Google Followed many duplicate links, how to solve problem?

Forum Moderators: Robert Charlton & goodroi

Message Too Old, No Replies

Google Followed many duplicate links, how to solve problem?

Ma2T

10:43 pm on Sep 17, 2006 (gmt 0)

Hey there,

Im hoping you can offer some advice, I have been trying out a tagging system, but decided not to use it as I felt it would just lead to duplicate content.

But now disaster, I didn't realise some that links to these tags were automatically created, and now google has been all over them! Disaster!

In the last 24 hours, I checked logs and google has been on about 200 of these links.

All like this: (eg)
/index.php?tag=word1
/index.php?tag=word2
/index.php?tag=word3

I have removed all links to these urls, but google has already been all over them.

I do NOT want these in google!, I can remove the tag system, so all of these links will go to a 404 page. Or should I set up some kind of redirect to the main page?
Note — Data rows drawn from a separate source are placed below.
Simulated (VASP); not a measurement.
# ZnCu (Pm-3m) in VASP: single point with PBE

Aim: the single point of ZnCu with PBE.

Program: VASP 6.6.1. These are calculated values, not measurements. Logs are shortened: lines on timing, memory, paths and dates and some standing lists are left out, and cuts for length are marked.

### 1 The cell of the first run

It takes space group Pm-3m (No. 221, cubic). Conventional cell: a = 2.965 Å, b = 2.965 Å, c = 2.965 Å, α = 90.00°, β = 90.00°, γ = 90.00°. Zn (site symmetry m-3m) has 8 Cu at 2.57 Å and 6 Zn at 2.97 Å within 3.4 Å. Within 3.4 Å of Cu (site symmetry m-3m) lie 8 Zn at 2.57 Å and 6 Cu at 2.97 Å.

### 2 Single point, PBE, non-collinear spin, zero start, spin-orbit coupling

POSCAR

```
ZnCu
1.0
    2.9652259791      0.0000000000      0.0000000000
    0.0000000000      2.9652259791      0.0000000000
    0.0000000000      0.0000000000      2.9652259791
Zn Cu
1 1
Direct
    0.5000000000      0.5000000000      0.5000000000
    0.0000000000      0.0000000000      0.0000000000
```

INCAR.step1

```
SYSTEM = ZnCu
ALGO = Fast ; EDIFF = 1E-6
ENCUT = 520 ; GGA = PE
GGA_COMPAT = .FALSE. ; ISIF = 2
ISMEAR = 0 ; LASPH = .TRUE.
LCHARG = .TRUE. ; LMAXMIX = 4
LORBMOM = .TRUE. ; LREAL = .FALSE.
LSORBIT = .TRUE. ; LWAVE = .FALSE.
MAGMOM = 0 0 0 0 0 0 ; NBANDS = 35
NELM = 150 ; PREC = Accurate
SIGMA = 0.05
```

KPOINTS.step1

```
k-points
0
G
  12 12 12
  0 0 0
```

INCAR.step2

Or maybe write something in the robots.txt file? although would this be too late as google has already been on these links and active pages?

Many thanks for your advice.
Matt

g1smd

11:00 pm on Sep 17, 2006 (gmt 0)

Whatever you do it will now take up to a year for Google to drop them; but that will not be a problem if you follow the right steps.

The problem will continue if all of the alternative URLs for the content are allowed to be indexed again and again.

There are three ways to fix this. Use whichever one you want. Either:
- modify the script so that it detects the requested URL and forces a 301 redirect to the canonical form, or,
- modify the script so that it detects the requested URL and adds a meta robots noindex tag on all unwanted formats, or
- add a disallow statement in the robots.txt file to disallow the unwanted forms.

You must use one of the above options to tell Google to no longer index the alternative URLs.

What will happen next is that they will get marked as Supplemental Results (they may actually fall out of the normal index within weeks, and then reappear as a Supplemental Result in a few months time) and will hang around in the index for another year.

As long as the unwanted URLs return either a noindex, or a 301 redirect, you will cure the problem. Fix the problem with one of those, then forget about it.

Ma2T

11:50 pm on Sep 17, 2006 (gmt 0)

Thanks for your reply g1smd.

In my panic I have read up on the robots info, and did much of what you recommend.

On the pages I do not want index I have added in the following Meta Tag.
<META NAME="ROBOTS" CONTENT="NOINDEX, NOFOLLOW, NOARCHIVE, NONE">

But these pages will have to be recrawled, which would take some time, so I also did added the following to my robots.txt

User-agent: *
Disallow: /*?tag=*

I checked this on google sitemaps tool, and it seems to work correctly.

You mention that the pages will still get indexed, probably as supplemental results, this is still bad no? As they are duplicate results.

The pages are still physically there, I could also add a redirect from these pages to the index or something. Would this help also?

Any way to eliminate the supplemental listings?

Thanks again for your reply and help :)

g1smd

12:01 am on Sep 18, 2006 (gmt 0)

To be clear, you cannot immediately fix Supplemental Results. Google hangs on to them for one year after you make the changes on your site.

Use the meta tag to get the alternative URLs deindexed. Ensure that the noindex meta tag does NOT appear on the version that you do want to still show up in the index.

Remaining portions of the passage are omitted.